During a press conference following a meeting of the trade union's national committee, the Independent Luxembourg Trade Union Confederation (OGBL) called on the government to curb or stop the "bracket creep".
The concept of the bracket creep originated in Switzerland, where it is known as kalte Progression (which means "cold progression" in German) and describes a process by which wages and salaries are pushed into higher tax brackets as a result of indexations in response to inflation. While wage indexations are meant to boost purchasing power, there is a real risk that a person's income may be taxed at a higher rate than before. This means that an indexed salary may be taxed at a higher rate despite the fact that its real value remains the same. In other words, purchasing power actually decreases as a result of indexation. The phenomenon of the bracket creep is thus a result of how the tax system works when there is inflation.
"This bracket creep must be stopped immediately," OGBL President Nora Back declared, adding that "the government must act without further delay before the end of this legislative session." The trade union plans to launch an awareness campaign on this issue in January.

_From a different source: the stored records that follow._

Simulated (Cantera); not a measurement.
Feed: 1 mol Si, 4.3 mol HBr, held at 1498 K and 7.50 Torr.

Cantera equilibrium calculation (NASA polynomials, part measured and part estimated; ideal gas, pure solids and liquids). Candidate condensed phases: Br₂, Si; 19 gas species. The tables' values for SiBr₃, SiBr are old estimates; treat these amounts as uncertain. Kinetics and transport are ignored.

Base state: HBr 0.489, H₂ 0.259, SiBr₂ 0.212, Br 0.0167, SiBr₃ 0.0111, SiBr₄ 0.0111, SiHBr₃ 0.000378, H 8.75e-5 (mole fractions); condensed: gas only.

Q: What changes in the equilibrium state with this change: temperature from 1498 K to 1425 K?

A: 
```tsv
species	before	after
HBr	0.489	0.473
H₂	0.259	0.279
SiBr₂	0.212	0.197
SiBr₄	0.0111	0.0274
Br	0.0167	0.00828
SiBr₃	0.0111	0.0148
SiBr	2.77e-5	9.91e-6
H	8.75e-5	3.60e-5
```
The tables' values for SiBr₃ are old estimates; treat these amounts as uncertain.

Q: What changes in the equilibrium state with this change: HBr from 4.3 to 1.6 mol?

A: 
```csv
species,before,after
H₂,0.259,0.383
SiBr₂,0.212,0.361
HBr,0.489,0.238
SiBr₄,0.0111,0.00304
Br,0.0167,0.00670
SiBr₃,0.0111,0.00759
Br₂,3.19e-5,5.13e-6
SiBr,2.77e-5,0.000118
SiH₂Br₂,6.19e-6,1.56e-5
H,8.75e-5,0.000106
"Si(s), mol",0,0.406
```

The OGBL reiterated its opposition to introducing a cap on wage indexations, with Back arguing that "capping the indexation system would not result in any benefits for those with lower and medium incomes."
The trade union representatives also addressed the housing crisis, stressing the importance of fighting "speculation on the real estate market, where the property tax is partly failing."
As for the public sector wage agreement, which was signed last Friday, the OGBL leaders expressed surprise that they had not been invited to participate in the negotiations. Back concluded by stressing that there will no way around the OGBL during the next negotiations.